AN ORDINANCE to dissolve the union between the State of South Carolina and other States united with her under the compact entitled “The Constitution of the United States of America.”
We, the people of the State of South Carolina, in convention assembled, do declare and ordain, and it is hereby declared and ordained, That the ordinance adopted by us in convention on the twenty-third day of May, in the year of our Lord one thousand seven hundred and eighty-eight, whereby the Constitution of the United States of America was ratified, and also all acts and parts of acts of the General Assembly of this State ratifying amendments of the said Constitution, are hereby repealed; and that the union now subsisting between South Carolina and other States, under the name of the “United States of America,” is hereby dissolved.
Done at Charleston the twentieth day of December, in the year of our Lord one thousand eight hundred and sixty.
Source: Official Records, Ser. IV, vol. 1, p. 1.
I was hoping you would weigh in. Have you seen the movie?
Not yet. I did see “Abraham Lincoln, Vampire Hunter” which was pretty good. I’ll get to this. My gripe though is that the film looks at, I think, the wrong period of Lincoln’s life. It should have covered 1862-1864.
Lincoln was a Statist. Nuff said.
Slavery was dying a slow death and it would have gone away. That being said, it was a good thing. However, ask anyone from SC about the Civil War and they will tell you, “We did not want a bunch of Yankees telling us what to do!”
Slavery was made legal again in the 1960s.
Would anyone condone a person who sent the equivalent of 8,000,000 men today to death for ant reason short of mass murder?
Lincoln was a foul human being who like Obama could not accept people who did not bow down to him. He suspended habeus corpus illegally, instituted an income tax illegally, and directed atrocities to be committed against the southern people. He condone the rape of southern women by Sherman’s army. He should be considered a war criminal rather than an honored President. But, winners get to spin their own truths. Just ask Obama.

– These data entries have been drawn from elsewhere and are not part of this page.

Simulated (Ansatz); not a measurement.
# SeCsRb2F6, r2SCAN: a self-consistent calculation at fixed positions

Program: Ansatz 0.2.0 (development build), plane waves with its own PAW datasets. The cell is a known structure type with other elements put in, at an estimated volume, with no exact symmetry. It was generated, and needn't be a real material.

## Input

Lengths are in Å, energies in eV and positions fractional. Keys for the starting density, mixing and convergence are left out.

No, but I have noticed how otherwise good FReepers who are also Lost Cause Losers default to libtard-type reasoning when it comes to these discussions.
(To the tune of John Brown's Body)
"We'll hang Jeff Davis from a sour apple tree..."
And the losers get to write their mythologies.
By that logic, it makes no sense that the republican party is fighting to keep taxes low on the top 1% -- since almost ALL of us conservatives do NOT FALL into that top 1%. So clearly conservatives aren't fighting to stop tax increases.
And if makes no sense that liberal men fight for abortion, since none of them will ever get an abortion. So they must not be fighting for abortion.
And since 49 states of us don't live in Arizona, certainly none of us could be fighting to uphold Arizona's illegal immigration laws. We don't have anything to do with them....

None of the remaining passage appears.